The shorts on Wall Street—those who bet on things going down in value—serve the purpose of telling the investment world that a lot of investors think there’s something rotten in the assets they short: early warning. Every transaction on Wall Street is between an investor who thinks the asset being bought and sold is going up and one who thinks it’s going down. (Okay, some sellers just need the money for their divorce.)

So if the shorts are not the bad guys, who are?

The liars. The appraisers, the mortgage borrowers who lied about their income and net worth, the mortgage brokers who knew they were lying and encouraged them to do so, the bond-rating agencies who said the bad mortgages were AAA, the Wall Street bankers who bought the bad mortgages and resold them to Main Street investors, FNMA and FHLMC.

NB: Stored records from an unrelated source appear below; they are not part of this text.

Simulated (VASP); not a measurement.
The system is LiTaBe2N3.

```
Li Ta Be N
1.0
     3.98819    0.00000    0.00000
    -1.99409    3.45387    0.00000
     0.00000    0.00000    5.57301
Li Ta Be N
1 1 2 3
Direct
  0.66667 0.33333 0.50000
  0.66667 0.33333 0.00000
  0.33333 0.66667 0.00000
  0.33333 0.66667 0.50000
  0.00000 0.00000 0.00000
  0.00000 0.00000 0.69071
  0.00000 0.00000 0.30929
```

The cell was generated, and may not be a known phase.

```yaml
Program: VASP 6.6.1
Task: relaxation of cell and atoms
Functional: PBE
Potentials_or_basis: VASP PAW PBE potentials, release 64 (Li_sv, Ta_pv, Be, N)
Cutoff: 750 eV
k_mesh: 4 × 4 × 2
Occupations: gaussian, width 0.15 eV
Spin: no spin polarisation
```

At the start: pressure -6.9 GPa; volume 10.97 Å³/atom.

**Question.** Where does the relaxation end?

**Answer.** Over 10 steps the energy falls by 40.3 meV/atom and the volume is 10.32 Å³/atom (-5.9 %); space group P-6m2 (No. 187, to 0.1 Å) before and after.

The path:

The incompetents. The politicians and regulators who either thought they could buy votes by increasing the percentage of homeowners or who went through the motions of regulating but who were incompetent or who backed off when the regulatees complained.

Those who sinned by silence when they should have protested: Realtors® and title/escrow companies. Unlike the liars above, they did not have to sign off on the lies, but they profited from them and knew they were lies.

A trillion dollars of value wiped out

The movie and others say the 2008 crash wiped out a trillion of value. Bull! 

That “value” was the bubble that the substandard lending created. The crash essentially was values going back to the normal they were at when mortgages were only made to people who could pay them back.

Were any of the above liars, incompetents, or knowing participants sent to jail? No. They could all point the finger of blame at others and the government was one of the others and did not want to receive any blame.

Did any who made money on the way up lose it on the way down? Hell, yes, notwithstanding many saying Wall Street suffered no financial losses. Bear Stearns shareholders lost something like 90% of their share value. Something similar happened to Lehman employees and shareholders, although I think Lehman ultimately turned out to be more illiquid than bankrupt. All the independent investment banking companies had to be taken over by banks or become bank holding companies so the Federal Reserve could be involved in their bailouts.

Did the taxpayers get screwed? That was the claim, but as with Lehman, I think when all was said and done, the government’s net losses were far smaller than initially feared. Again, the bailed-out companies often had the needed net worth and when their assets were liquidated, the government got paid off.

Who lost when the shorts won?

So who funded the gains of the shorts? Well, although they made the biggest profits individually, there were only about a dozen of them. I would guess they split about $30 billion total profits, which is a tiny fraction of the $82 trillion world bond market.

Who lost the $30 billion? Companies like AIG Financial Products, Goldman who were, to an extent, on the other side of the bets by the shorts. And the Main Street boobs and pension funds and other institutions in America and around the world who ultimately ended up buying the mortgage bundles containing the bad mortgages. As with the arithmetic of the average deal on the way up, the arithmetic on the way down was that many lost a little so that a dozen shorts could individually make more than anyone previously in history.